Created attachment 1421324 [details] working_inventory
Created attachment 1421325 [details] non-working inventory
Scott, you have correctly identified the anomaly. I attach an example of a working inventory and a non-working inventory.
Thank you for the example inventories. I am unable to track down the issue with the information provided so far. Please attach a log file with -vvv output. Please also attach yaml dump of the effected inventory using: $ ansible-inventory -i hosts --list --yaml
We have exactly the same behavior with the ansible installer 3.9.27 and 3.9.30. All region labels get lost during the installation (when glusterfs is deployed), only region=storage survives. All other node labels survive the installation. Our current workaround is to change the node labels and selectors to something different, e.g type=master, type=infra, etc...
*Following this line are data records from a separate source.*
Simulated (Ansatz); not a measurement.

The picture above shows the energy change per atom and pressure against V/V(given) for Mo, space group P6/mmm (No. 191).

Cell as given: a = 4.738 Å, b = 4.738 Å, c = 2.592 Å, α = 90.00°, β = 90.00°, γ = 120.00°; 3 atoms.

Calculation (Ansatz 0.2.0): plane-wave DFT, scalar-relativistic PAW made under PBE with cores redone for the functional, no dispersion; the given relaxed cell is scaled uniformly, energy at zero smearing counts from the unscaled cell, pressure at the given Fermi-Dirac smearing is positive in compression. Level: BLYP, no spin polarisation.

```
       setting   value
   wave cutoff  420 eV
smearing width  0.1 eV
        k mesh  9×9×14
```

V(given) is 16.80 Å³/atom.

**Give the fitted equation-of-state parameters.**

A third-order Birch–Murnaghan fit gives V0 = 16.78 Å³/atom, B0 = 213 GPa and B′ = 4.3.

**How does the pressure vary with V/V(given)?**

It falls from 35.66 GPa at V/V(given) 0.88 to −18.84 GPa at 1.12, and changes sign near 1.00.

We ran the following command against a customer's setup where we believe this bug may be manifesting itself: ansible-inventory -i [inventory file] --list --yaml The resulting YAML file shows the correct openshift_node_labels across the masters, infra, and workers. Regardless of what Ansible is receiving from the inventory, installing with two Gluster clusters (one for apps and one for logging, metrics, and registry) results in all nodes being labeled as region=infra. We plan to test and see if the behavior is repeatable without the Gluster installation playbooks being run. We are also looking in the 3.9 roles and playbooks where Ansible's oc_label module is used to try and determine where Ansible may be applying the incorrect label.
There problem here is that you're using "region" as your node-selector label for CNS. Each node can only have one label of a given name, so any node that is designated for GlusterFS will have its region label value changed to "cns". An easier solution would be to change the node selector to something like "storage=glusterfs".
The problem described above is a result of the combination of several inventory variables. openshift_storage_glusterfs_nodeselector: "region=cns" openshift_storage_glusterfs_wipe: true By specifying the node selector with the key 'region' as well as setting openshift_storage_glusterfs_wipe=True, a task [1] during install will remove all labels from all hosts with the 'key' defined in the node selector. Thus, all 'region' labels are removed from all hosts, and then only the label region=cns is added. To resolve this issue, specify a custom node selector that does not use 'region' as the key, or do not specify any openshift_storage_glusterfs_nodeselector in the inventory which would allow the default node selector of 'glusterfs=storage-host' [2]. This issue does not exist in release-3.10 as the 'Unlabel' task does not exist due to code refactoring for additional improvements in the openshift_storage_glusterfs role. Please report if the above recommendations will resolve this issue. [1] https://github.com/openshift/openshift-ansible/blob/release-3.9/roles/openshift_storage_glusterfs/tasks/glusterfs_deploy.yml#L19-L26 [2] https://github.com/openshift/openshift-ansible/blob/release-3.9/roles/openshift_storage_glusterfs/README.md#role-variables
This is believed to be a misconfiguration. Please see the suggestion in Comment 11.